July 30, 2014
Partner John Emanoilidis comments in a Financial Post article on Augusta Resource Corporation’s recent case indicating Canadian securities regulators are still having a tough time with the poison pill takeover defence.
Below is an excerpt of the article.
One might have thought otherwise after the B.C. Securities Commission reached the Augusta decision in May. The regulator said it would let Augusta leave its plan in place for an unheard of 155 days in the face of an unwanted bid from HudBay announced in February. Yet the commission didn't provide its detailed reasons until June 24. Those make it clear the regulator was motivated only by the unique facts of the case, and not by a change in policy.
That means that it's hard to pin down whether regulators across the country have changed their tune on poison pills, lawyers say.
The fate of poison pills is important because there's a fair bit of MA underway in the mining sector, and it's not all friendly. This has boosted interest in the availability of the standard hostile takeover defence in Canada, the shareholder rights plan or poison pill.

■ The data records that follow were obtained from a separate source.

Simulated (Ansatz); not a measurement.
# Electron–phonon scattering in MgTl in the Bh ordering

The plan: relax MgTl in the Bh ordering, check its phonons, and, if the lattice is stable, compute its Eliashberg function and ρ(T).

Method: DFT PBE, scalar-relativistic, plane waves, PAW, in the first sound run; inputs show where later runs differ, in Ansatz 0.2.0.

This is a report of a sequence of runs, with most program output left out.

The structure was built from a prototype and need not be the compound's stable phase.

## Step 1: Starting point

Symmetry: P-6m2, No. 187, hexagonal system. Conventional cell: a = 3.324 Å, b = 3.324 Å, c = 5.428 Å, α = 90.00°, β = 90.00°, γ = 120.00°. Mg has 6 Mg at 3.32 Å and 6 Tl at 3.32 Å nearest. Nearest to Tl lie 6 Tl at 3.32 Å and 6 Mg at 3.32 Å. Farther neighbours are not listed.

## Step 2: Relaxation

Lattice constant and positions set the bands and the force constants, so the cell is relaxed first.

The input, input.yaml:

In theory, a poison pill allows a company's board to flood the market with so many shares that a hostile bidder wouldn't be able to follow through on its offer. In practice, no Canadian company would ever use one because it would destroy the value of its existing shares. Their real value is buying the target company's board some time to find an alternative to the hostile offer.
"The commissions could clarify in a policy statement that we would expect that rights plans would not be terminated by the securities commissions earlier than X number of days in circumstances where there's been a vote," John Emanoilidis, co-head of the MA practice at Torys LLP in Toronto.